Atlantic City has been a mess for years now, the root of the problems stems from increased competition along the east coast, particularly starting in 2006 when the first casino opened in Pennsylvania. Previously Pennsylvania residents would travel across the border and spend money in Atlantic City casinos, now Pennsylvania has passed New Jersey to be the second largest gambling revenue state behind Nevada. Maryland has a bunch of new casinos opening up too and Massachusetts just granted a couple casinos licenses, competition is not going to let up anytime soon, and thus the Atlantic City market has been forced to shrink dramatically. We started 2014 with 12 casinos in Atlantic City, 4 casinos have closed so far (Trump Plaza, Revel, Showboat, and Atlantic Club) and the Trump Taj is likely to make it 5 when it finally shuts its doors in the next month or two (Icahn is Trump Entertainment's largest creditor).
The decreased competition has increased foot traffic at Tropicana's flagship Atlantic City casino and resort. The company made a savvy purchase of Atlantic Club's patron database and gaming equipment that has led to increased slot customer volumes (the most predictable kind of gaming revenue). While overall Atlantic City gaming revenue declined 9.3% across the city, Tropicana's casino revenues were up $21 million in Q3 2014 or 33% compared to Q3 2013. New Jersey has also approved the use of $18.8 million in CRDA deposits (otherwise basically restricted cash) and $4.8MM in grant money through the New Jersey Economic Development Authority to invest in the Atlantic City casino, all in, Tropicana is going to spend nearly $40MM upgrading the property while weaker players have been putting off capex and exiting the market. Previously seen a source of risk, the Tropicana Atlantic City has the potential to provide continued upside surprises as the AC market rebalances itself.
Another piece of good news happened this past January when the company received $32MM in cash as part of their property tax dispute with the city, previously it was going to be in the form of annual tax credits going out to 2017. A lot of this money will go to upgrading the Atlantic City property, but it also skews the first quarter results so keep that in mind when running your own numbers.
Real Estate Value
Most gaming companies have extensive real estate holdings, and in today's market that means activist pressure to re-evaluate capital structures and spinoff the real estate into a REIT.

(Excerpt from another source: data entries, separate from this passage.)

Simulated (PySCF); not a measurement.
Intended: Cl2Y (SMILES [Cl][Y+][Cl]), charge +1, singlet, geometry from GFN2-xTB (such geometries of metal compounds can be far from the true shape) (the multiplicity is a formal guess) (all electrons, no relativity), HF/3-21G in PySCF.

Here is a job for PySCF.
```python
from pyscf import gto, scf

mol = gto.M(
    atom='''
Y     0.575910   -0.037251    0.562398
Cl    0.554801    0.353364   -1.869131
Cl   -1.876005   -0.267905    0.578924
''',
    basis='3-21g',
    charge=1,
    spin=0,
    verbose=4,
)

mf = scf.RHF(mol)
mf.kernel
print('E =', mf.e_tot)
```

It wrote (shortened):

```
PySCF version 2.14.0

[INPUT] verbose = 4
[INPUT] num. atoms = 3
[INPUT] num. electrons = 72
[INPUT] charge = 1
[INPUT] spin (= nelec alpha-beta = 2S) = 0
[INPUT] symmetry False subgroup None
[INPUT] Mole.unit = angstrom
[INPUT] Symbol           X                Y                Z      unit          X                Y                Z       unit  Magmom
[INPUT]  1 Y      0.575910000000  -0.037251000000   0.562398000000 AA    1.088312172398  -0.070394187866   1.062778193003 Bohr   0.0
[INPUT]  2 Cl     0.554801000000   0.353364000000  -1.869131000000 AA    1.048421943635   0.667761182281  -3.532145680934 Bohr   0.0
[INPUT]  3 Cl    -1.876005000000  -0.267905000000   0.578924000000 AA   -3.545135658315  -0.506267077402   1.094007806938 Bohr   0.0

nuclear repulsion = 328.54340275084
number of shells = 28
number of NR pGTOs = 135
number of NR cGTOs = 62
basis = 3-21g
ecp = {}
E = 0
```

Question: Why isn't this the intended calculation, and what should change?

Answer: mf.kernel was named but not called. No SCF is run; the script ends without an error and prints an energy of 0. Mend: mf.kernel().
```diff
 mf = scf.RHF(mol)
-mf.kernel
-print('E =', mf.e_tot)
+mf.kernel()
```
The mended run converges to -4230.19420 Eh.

- Penn Gaming (PENN) did a PropCo spinoff of their real estate assets in November 2013 which created Gaming & Leisure Properties Inc (GLPI), a REIT that triple net-leased backed the casinos to Penn Gaming and is pursuing additional acquisitions.
- Pinnacle Entertainment (PNK) announced plans to spinoff its real estate into a REIT on 11/6/14, activist Orange Capital had been pushing Pinnacle for a REIT conversion since Penn completed the GLPI transaction.
- Boyd Gaming (BYD), owner of the Borgata in Atlantic City, discussed the possibility of a REIT conversion on 10/30/14 and engaged Greenhill as an adviser.
- Caesars Entertainment (CZR) announced on 11/18/14 that they've approached their senior lenders about a plan to convert the company's 44 properties (including several in Atlantic City) into a REIT in order to help their over leveraged balance sheet. Caesars is a distressed play at this point, and the REIT conversion would likely be part of a bankruptcy reorganization.
In addition to owning most of their casinos, Tropicana also owns some other real estate assets including the two luxury hotels in St. Louis that were part of their Lumiere purchase, the HoteLumiere and the Four Seasons, the replacement cost is likely in the $150-200MM range for the combination of the two. They also own "The Quarter" adjacent to their Atlantic City casino, a 200,000 square foot Havana-themed mixed retail development featuring shopping, restaurants, nightclubs and an IMAX theatre, the development cost $285MM to build in 2004, even if its worth just a fraction of that, its still significant when compared to Tropicana's $520MM enterprise value.
The best comparable private market value transaction is still the December 2012 purchase of Ameristar by Pinnacle Entertainment for $2.8 billion including the assumption of debt for a 8.4x EBITDA multiple. But Icahn Enterprises (IEP) makes it a little easier coming up with a value by publishing a quarterly NAV estimate which gives a valuation for Tropicana at 7.5x EBITDA, about a turn lower than it's larger more liquid peers which seems appropriate.
Of course, we're tied to the hip with Icahn (plus its only a small fraction of IEP) as minority investors and might not see that valuation unless there's a liquidity event. But I also think there's plenty of potential for additional upside, we might start to see improved wage growth in 2015, and in combination with lower gas/energy prices should increase discretionary incomes in Tropicana's middle class demographic market. It might be a stretch, but just maybe with the economic recovery picking up steam, states and municipalities budget's could improve enough to not turn to casinos revenue to plug holes and restore some sanity to the competitive landscape. Even if you have a more cynical view of the industry landscape, Tropicana's valuation provides a nice margin of safety with the benefit of having Carl Icahn, an experienced gaming investor, making the capital allocation decisions and hopefully unloading it at a cyclical top.